Time to grab a strong cup of tea and dive into the complicated, slightly unhinged, and ALWAYS dramatic world of royal titles. Today’s edition? Will Camilla Parker Bowles, aka Camilla, Duchess of Cornwall, be Queen of England once her husband, Prince Charles, becomes king? Answer: Yes! Ish! In fact, Queen Elizabeth just announced the news. But it’s honestly been a whole thing up until now, so let’s break it down.
The Precedent for King/Queen Titles Is…Complicated
If you recall, Queen Elizabeth’s late husband, Prince Philip, was not king. He was a prince—I mean, it’s right there in the title! Why? Because, per CBS, Philip was never in line to the English throne. In fact, the Queen had to make a whole letters patent (basically, a royal law) just to make Philip a prince of the United Kingdom, and the palace released the following statement:
“The Queen has been pleased by Letters Patent under the Great Seal of the Realm bearing date 22nd February, 1957, to give and grant unto His Royal Highness the Duke of Edinburgh, K.G., K.T., G.B.E., the style and titular dignity of a Prince of the United Kingdom of Great Britain and Northern Ireland, Whitehall.”
So for a while there, the assumption was that Camilla would take a leaf out of Philip’s book and become Princess Camilla once Charles is king. However…

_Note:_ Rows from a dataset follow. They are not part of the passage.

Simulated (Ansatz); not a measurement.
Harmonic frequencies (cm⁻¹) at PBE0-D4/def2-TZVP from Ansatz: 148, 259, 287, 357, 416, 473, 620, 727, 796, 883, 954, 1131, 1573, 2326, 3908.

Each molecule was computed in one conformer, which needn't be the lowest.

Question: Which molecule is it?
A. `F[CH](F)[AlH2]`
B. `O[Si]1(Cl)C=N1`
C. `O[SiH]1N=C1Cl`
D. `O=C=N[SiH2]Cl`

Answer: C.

It Was Always Clear That Camilla Could Become Queen if She Wanted To
Consider this lady:
That’s Queen Elizabeth’s mother, aka King George VI’s wife, aka the queen consort. This is a super-common title for the spouse of a ruling king, and it becomes official during the coronation. As the royal website puts it:
“Unless decided otherwise, a Queen Consort is crowned with the King, in a similar but simpler ceremony. If the new Sovereign is a Queen, her consort is not crowned or anointed at the coronation ceremony.”
But let’s dive deeper into that “unless decided otherwise” line, shall we? ’Cause, um…
Camilla Originally Wanted to Be “Princess Consort”
Back when Charles and Camilla married in 2005, the couple issued a statement saying she planned to “use the title HRH the Princess Consort when the Prince of Wales accedes to the throne.” And then in March 2020, reps for the couple reiterated this to The Times, saying, “The intention is for the duchess to be known as princess consort when the prince accedes to the throne. This was announced at the time of the marriage and there has been absolutely no change at all.”
So why did Camilla initially want to be princess consort and not queen consort? Apparently, this decision was made partly out of respect to Princess Diana—which is also why Camilla doesn’t use the title Princess of Wales and instead goes by Duchess of Cornwall.
As royal expert Marlene Koenig told Town & Country, when she married Prince Charles, “Camilla was not popular or well liked, [although] this has changed a lot since the marriage as Camilla has taken on a lot of patronages and Charles is a lot happier. Still, [there was] a lot of tension and anger among a certain element of the population—so it was decided that Camilla would be styled as the Duchess of Cornwall, even though, of course, she is the Princess of Wales.”
Here’s the thing though. Constitutional Affairs Minister Christopher Leslie implied all the way back in 2005 that it doesn’t really matter if Charles and Camilla want Camilla to become princess consort because “this is absolutely unequivocal that she automatically becomes queen when he becomes king.”
Either way, the Queen just made it abundantly clear that she wants Camilla to go by queen consort, releasing a statement to mark her Platinum Jubilee saying, “When, in the fullness of time, my son Charles becomes King, I know you will give him and his wife Camilla the same support that you have given me. And it is my sincere wish that, when that time comes, Camilla will be known as Queen Consort as she continues her own loyal service.”
And Charles and Camilla released a statement of their own saying, “The Queen’s devotion to the welfare of all her people inspires still greater admiration with each passing year. We are deeply conscious of the honor represented by my mother’s wish.” So that settles that!